Inclusive School Libraries

IFLA session explores tactics for accessibility and advocacy

August 22, 2016

Top row (left to right): Lesley Farmer, Gertrude C. Umunnakwe, Emmanuel U. Anyanwu, Valérie Glass, Isabel Mendinhos. Seated (left to right): Clayton Copeland, Karen Gavigan, and Elizabeth Burns.
Top row (left to right): Lesley Farmer, Gertrude C. Umunnakwe, Emmanuel U. Anyanwu, Valérie Glass, Isabel Mendinhos. Seated (left to right): Clayton Copeland, Karen Gavigan, and Elizabeth Burns.

What’s the best way to provide resources, instruction, and librarianship to both typically and differently able students?

At “Inclusionary Practices to Support School Libraries,” a Thursday morning session at the International Federation of Library Associations and Institutions (IFLA) World Library and Information Congress, librarians from Nigeria, France, Portugal, and the United States attempted to answer this question by examining inclusionary and accessibility strategies in school libraries.

Clayton Copeland and Karen Gavigan, both instructors at the University of South Carolina School of Library and Information Science, shared findings from a middle-school classroom they observed in a rural, low-income area of the southeastern US. They spoke of Miss Sally, the librarian who cultivated a love for library time among her typically and differently able students.

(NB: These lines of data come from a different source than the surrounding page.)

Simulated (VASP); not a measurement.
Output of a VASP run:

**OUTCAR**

“It is a well-tooled librarian who is able to create an inclusive and accessible environment,” Copeland said. “Individualize, don’t generalize,” was Copeland’s advice for inclusivity.

Copeland and Gavigan say that Miss Sally’s differently able students began to feel safe and equal in the setting she created, and her typically able students began to form relationships with them outside of the library, on field trips and at school sporting events.

Copeland and Gavigan noted that one challenge to creating such an environment is a hesitation and fear among librarians about knowing what “developmentally appropriate teaching strategies” are for students.

Valérie Glass, of the Association des Professeurs Documentalistes de l’Éducation Nationale
Valérie Glass, of the Association des Professeurs Documentalistes de l’Éducation Nationale

Valérie Glass, of the Association des Professeurs Documentalistes de l’Éducation Nationale in Paris, also studied how programs and activities in schools can reach students of different abilities and backgrounds. “There’s an inclusive dimension enshrined in most French educational acts,” said Glass.

Her research found that key to creating an inclusive environment is adopting a wide range of resources and library materials for different abilities. Glass suggested video games, manga, and magazines as items to attract differently able students.

She also emphasized the importance of tailored support and multidisciplinary work to reach all types of learners.  An example of this is a web radio class where “each student can have a role” in producing the show, Glass said.

Isabel Mendinhos, of the School Library Network in Lisbon, Portugal, found out that very little was being done in her country with regard to special needs educational services. Her organization sought to provide schools with adequate resources in accessible formats, and bring some measure of consistency, adequacy, involvement, and sustainability to the collaborative work between school librarians and special education teachers.

The program, in partnership with the Ministry of Education, reached 7,309 students across 72 districts and brought more inclusive teaching materials—such as worksheets, puzzles, subtitled videos, and multisensory books—to schools.  As a result, librarians noticed changes in attitudes among students, and special needs students started using the library by their own initiative.

Mendinhos said that some factors that made her program successful were training, family involvement, school principal support, partnerships, and resource sharing.

While the session reaffirmed that school libraries and librarians do essential work, the defunding of school libraries was the inspiration for a paper by Elizabeth Burns, assistant professor for teaching and learning at Old Dominion University in Norfolk, Virginia. Burns decided to focus her research on school library advocacy success, and surveyed 815 school librarians across 17 states, asking participants to self-report their advocacy activities.

Activities included speaking at school board and PTA meetings, reading and distributing literature, attending a library legislative demonstration, and organizing meetings with administration. While Burns noted that there were high numbers and participation in activities, she noted that there is more room for advocacy. “Those who are working within school communities are seeing a shift in perception,” she said.

Emmanuel U. Anyanwu of Federal Polytechnic Nekede, and Gertrude C. Umunnakwe of the Federal University of Technology Owerri, both located in Nigeria, examined the role of stakeholders and the Ministry of Education in the implementation of school library guidelines (SLG) in their country. Some current challenges to SLG implementation are the lack of inspection of schools, the recruitment of nonqualified teachers and librarians, an indifferent attitude by the government, and proliferation of private schools in Nigeria.

Even given these obstacles, Anyanwu said there are certain strategies for attracting stakeholders to your cause, such as lobbying and advocacy, naming school buildings in honor of donors, and revisiting the activities of the school library section of the Nigerian Library Association.

“I think you’re seeing a culture of inclusion today,” said Lesley Farmer, chair of IFLA’s School Libraries Section and professor of library media at California State University, Long Beach. “And it requires risk-taking.”